Faced with a second-and-10 from their 25 with six seconds left and trailing by seven, the Saints executed one of the most amazing plays in the history of the league, a play that was almost too surreal to believe. It featured three laterals, looked like something from a backyard game of kill the ball carrier and culminated with Jerome Pathon running in for the final 21 yards and a touchdown.
After a video review by referee Gerry Austin, it was ruled that all laterals were legal, seemingly giving the Saints a tying touchdown and 15 more minutes of overtime.
Instead, as players celebrated on the sidelines, veteran kicker John Carney pushed his extra point wide right, setting off a jubilant celebration among the sparse crowd of 49,207 at Alltel Stadium.
"Was that blocked?" Saints tight end Walter Rasby asked a reporter on the sideline.
"Nope, he just missed it," Rasby was told. He then collapsed to the ground, covering his face with his hands.
The unthinkable happened, a missed extra point by a kicker Saints coach Jim Haslett said earlier this year he would trust with his life to make a kick.
"If that were the case, I'd probably be dead," said Haslett.
Said Carney: "I just came out of the kick early and pushed it. There's no excuse for it. As far as kickers are concerned, that's as bad as it gets."
Of Carney's four missed extra points, two were blocked. The last one he actually missed came in 1993 when he was with the San Diego Chargers.
The Saints (7-8) had slim playoff chances anyway, needing a variety of things to occur even if they had won their final two games, but to be eliminated on a missed extra point after such an amazing play made it sting even more.

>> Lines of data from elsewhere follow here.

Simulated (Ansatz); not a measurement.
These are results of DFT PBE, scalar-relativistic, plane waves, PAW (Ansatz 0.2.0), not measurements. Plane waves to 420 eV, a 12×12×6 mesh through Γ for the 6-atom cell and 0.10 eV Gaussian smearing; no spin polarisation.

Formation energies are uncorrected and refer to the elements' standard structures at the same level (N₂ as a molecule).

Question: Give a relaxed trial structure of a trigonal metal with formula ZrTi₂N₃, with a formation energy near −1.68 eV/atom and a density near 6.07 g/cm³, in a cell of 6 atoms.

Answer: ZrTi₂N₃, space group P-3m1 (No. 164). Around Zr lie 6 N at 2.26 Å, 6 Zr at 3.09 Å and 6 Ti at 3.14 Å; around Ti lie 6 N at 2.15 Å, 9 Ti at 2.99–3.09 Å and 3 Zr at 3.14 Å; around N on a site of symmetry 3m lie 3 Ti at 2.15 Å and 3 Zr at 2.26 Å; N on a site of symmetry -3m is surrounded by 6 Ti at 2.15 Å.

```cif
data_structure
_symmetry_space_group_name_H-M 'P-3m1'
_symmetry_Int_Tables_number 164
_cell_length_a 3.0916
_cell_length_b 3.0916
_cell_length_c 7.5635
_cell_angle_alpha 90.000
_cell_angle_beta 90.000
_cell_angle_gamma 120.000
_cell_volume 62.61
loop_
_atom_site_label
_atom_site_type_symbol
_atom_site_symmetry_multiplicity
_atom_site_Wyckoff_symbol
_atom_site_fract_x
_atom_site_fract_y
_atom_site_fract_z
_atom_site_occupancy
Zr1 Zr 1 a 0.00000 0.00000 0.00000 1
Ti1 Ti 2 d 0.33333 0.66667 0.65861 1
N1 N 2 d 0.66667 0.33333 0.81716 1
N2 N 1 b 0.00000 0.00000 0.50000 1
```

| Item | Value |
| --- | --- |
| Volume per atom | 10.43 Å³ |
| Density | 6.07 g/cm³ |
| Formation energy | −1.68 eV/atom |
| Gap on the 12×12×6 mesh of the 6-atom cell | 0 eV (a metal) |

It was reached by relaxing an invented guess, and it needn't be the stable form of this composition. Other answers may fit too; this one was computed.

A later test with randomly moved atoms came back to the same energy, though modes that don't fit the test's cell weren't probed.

"That's the greatest play I've been involved with and one of the best I've seen," said Pathon. "But to have that high, and then have that low, makes it so tough to handle."
The Saints were clearly outplayed as Jacksonville's Fred Taylor rushed for a season-high 194 yards, while Deuce McAllister was held to 50 on 21 carries. Yet somehow the Saints were down just by seven late.
After a drive was stalled on a fourth-down incompletion -- one play after a controversial reversal on an interference penalty would have given the Saints a first down at the Jacksonville 1 -- the Saints appeared out of chances. But they held the Jaguars and forced a punt, taking over on their 25 with 11 seconds left. After an incomplete pass, they had one last play.
It turned out to be one of those I-was-there-plays that will be talked about for a long time -- even longer if Carney had made the extra point.
The play from the sideline was "All-go special." The play is designed for four receivers to run vertical routes against cover-two defense, which is vulnerable to that play. Three of those receivers were lined up to the left of quarterback Aaron Brooks, with Donte' Stallworth wide right.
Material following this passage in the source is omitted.